One of the well-known Japanese directors who continued to move forward in the third decade of his career is director Shunji Iwai (岩井俊二). He is a rare director who showcases fablelike tales with his distinctive visual style. His masterpiece, Love Letter, became a box office hit and still continues to inspire both Asian and international fans.
Iwai also has recently featured a lot of his works in the 29th Tokyo International Film Festival in which many of them served as the event’s highlight. With such great achievement, let us do the honor to look back into his journey to growth – from his prolific body of work to his much-deserved international reputation.
Iwai grew up in Sendai (仙台), the capital city of Miyagi (宮城) Prefecture in Japan. He received his education at Yokohama National University (横浜国立大学) and graduated in 1987. A year later, he started working in the entertainment industry by directing television dramas as well as music videos. Some of these included the likes of Maria (マリア), Lunatic Love (ルナティック・ラヴ), and the 1993 Fireworks, Should We See It from the Side or the Bottom? (打ち上げ花火、下から見るか? 横から見るか?), which brought him critical praise and the Best Newcomer award from the Japan Directors Association.
A few years later, he started producing more of his own films.
Iwai started with Love Letter in 1995 which was starred by Miho Nakayama (中山美穂), a Japanese pop singer and actress. It was considered as the first Japanese film to be shown after the World War II. Miho played the dual role of Hiroko Watanabe (渡辺博子) who lives in Kobe (神戸) and Itsuki Fujii (藤井樹) who has the same name of Hiroko’s fiancé in the film. Several flashbacks can be seen in the movie such as switching from the present to the past and vice versa. The film received a critical praise due to its captivating, tranquil, and dreamy story. The scenery with its wonderful snowy landscape has been shot perfectly, thanks to cinematographer Noboru Shinoda (篠田昇) who collaborated in making the film. It became very successful that it even reached South Korea and also helped break down the post-World War II barriers.

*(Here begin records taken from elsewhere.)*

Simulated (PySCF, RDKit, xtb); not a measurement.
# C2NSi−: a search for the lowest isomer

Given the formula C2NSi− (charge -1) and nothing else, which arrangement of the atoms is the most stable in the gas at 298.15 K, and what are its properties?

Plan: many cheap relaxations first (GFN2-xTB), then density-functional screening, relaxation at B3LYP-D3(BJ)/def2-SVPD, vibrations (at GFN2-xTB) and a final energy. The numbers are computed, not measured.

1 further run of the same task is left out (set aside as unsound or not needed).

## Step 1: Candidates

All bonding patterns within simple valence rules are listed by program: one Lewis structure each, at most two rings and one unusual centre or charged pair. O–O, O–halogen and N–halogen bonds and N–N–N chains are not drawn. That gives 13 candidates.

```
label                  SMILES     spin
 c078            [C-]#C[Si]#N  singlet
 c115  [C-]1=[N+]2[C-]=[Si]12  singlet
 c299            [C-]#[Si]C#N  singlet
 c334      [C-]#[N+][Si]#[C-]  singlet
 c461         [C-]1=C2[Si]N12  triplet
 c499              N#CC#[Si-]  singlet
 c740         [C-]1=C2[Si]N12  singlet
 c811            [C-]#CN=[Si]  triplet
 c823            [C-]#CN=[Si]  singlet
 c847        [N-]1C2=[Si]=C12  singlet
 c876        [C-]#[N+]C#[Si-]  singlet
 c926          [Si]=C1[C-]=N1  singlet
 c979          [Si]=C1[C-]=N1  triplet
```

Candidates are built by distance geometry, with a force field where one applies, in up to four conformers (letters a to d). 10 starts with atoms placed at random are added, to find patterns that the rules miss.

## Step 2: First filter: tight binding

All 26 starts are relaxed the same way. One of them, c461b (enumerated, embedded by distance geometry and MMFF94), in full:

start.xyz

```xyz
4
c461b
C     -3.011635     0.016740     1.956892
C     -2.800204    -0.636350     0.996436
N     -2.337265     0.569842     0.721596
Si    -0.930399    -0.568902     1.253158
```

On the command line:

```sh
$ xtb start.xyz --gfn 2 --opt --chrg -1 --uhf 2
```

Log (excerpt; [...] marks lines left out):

Another successful film of Iwai followed and was entitled Swallowtail Butterfly. It is a crime film which was released in 1996 and was starred by Hiroshi Mikami (三上博史), Chara, and Ayumi Ito (伊藤歩). The story centers on a teenage girl named Ageha (アゲハ) whose mother died and was then passed on from person to person. She started her new life under the care of Glico (グリコ), a prostitute. Several visual techniques were used in order to cover a wide array of genres involving reality. It also showed how people commit petty crimes in order to live out their dreams.
Some of Iwai’s other popular films are ARITA in 2002 and Hana and Alice (花とアリス) in 2004, which was his first comedy. For these films, he was able to make his own film scores.
In 2006, Iwai produced Rainbow Song which is starred by actor Hayato Ichihara (市原隼人) who played the role of a staffer in a television studio named Tomoya Kishida (岸田智也). This is a romantic film in which two persons have a hard time confessing their feelings for each other. He also produced a documentary film about the life of director Kon Ichikawa (市川崑) in which he had done a lot of interviewing.
Before obtaining his education at Yokohama National University, Iwai was already fascinated about filming. It is said that he spent much of his youth at Sendai theaters. He always set the tone of his film such as April Story which is all about a girl who leaves the island of Hokkaido (北海道) and goes to Tokyo to attend university. Springtime was creatively shown in the movie wherein cherry blossoms can be seen slowly cascading like snowflakes in one scene and like rain showers in another. He also debuted as an actor in the film Ritual which was released in 2000.
Apart from that, Iwai also created an Internet chat site which he used to gather discussion about Lily Chou-Chou, a fictional Japanese band which was used in his 2001 film, All About Lily Chou-Chou (リリイ・シュシュのすべて). The appearance of the band resulted from his team up with Takeshi Kobayashi (小林武史), a Japanese keyboardist, lyricist, arranger, composer, and record producer, in order to create music for a particular film.
Before the theatrical release of All About Lily Chou-Chou, it was preceded by a CD-ROM novel followed by a printed novel. Even after releasing several of his films, Iwai still felt immature when compared to directors such as Welles and Coppola. However, he believes that some of the great novelists produce good work after the age of 40.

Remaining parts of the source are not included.